May 12, 2009 |  3:00 am
Cripsvsbloods“Crips and Bloods: Made in America,” a documentary feature airing tonight on the PBS series "Independent Lens," begins with the arresting picture -- not a picture of an arrest, although those come soon enough -- of downtown Los Angeles hanging upside down in the sky. It's a simple but surprisingly potent image -- the city stood on its head -- and it captures as well as anything the menace and nonsense of its subject, the self-destructive assertion of territory and tribe.

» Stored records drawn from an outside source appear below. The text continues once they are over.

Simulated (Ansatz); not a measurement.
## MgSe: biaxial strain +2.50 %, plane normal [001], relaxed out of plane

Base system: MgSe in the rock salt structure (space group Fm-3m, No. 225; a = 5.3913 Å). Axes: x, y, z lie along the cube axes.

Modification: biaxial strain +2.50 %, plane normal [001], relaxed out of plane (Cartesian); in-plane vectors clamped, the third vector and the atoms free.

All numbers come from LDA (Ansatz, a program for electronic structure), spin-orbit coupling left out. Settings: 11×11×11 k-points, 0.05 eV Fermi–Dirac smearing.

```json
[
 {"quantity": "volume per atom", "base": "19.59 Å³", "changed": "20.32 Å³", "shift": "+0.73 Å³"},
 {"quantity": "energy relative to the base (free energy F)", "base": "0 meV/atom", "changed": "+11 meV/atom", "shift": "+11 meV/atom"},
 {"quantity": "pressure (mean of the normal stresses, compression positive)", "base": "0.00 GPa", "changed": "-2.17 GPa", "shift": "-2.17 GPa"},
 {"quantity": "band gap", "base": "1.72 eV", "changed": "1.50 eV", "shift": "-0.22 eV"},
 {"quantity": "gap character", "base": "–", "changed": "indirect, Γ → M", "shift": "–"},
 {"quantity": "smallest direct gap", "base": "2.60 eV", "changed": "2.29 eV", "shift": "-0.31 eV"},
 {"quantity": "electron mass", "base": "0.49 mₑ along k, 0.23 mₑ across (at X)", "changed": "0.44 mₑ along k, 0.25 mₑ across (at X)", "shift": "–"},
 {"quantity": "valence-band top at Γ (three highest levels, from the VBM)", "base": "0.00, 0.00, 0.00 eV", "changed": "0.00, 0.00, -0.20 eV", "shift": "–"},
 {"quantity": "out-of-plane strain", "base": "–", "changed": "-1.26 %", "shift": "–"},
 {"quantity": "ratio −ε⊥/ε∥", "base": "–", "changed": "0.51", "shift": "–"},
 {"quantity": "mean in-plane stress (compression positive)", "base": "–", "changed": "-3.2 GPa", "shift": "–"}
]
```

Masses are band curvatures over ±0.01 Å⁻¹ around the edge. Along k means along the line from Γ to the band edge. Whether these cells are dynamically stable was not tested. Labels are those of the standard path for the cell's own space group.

With a rivalry going back nearly 40 years, the Crips and the Bloods have long since become symbols of Southland life as iconic as swimming pools and movie stars, yet they belong to a circumscribed world most of us know only through the news or as a background for cop shows. Even given the body count -- some 15,000 dead according to this film -- they remain easy to ignore because -- to paraphrase an earlier L.A. gangster, Bugsy Siegel -- they mostly kill each other. (And when the bullets go stray, they kill only their neighbors.) Romanticized and demonized and in either case forbidding, they are hard to see straight. "Made in America" is not without its faults, but it does pull back the curtain a little; it cuts a few holes through the haze.

Director Stacy Peralta, former skateboarding champion and the director also of the well-regarded "Dogtown and Z-Boys," about the rise of modern skate culture, writes that he made the film to answer the question, "If affluent, middle-class white American teenagers were forming gangs, arming themselves with automatic weapons and killing one another, how would our country respond?" And, given the obvious answer -- with concern -- "why is it that young African-Americans have been involved in this spiral of death for over four decades with no viable solution in sight?"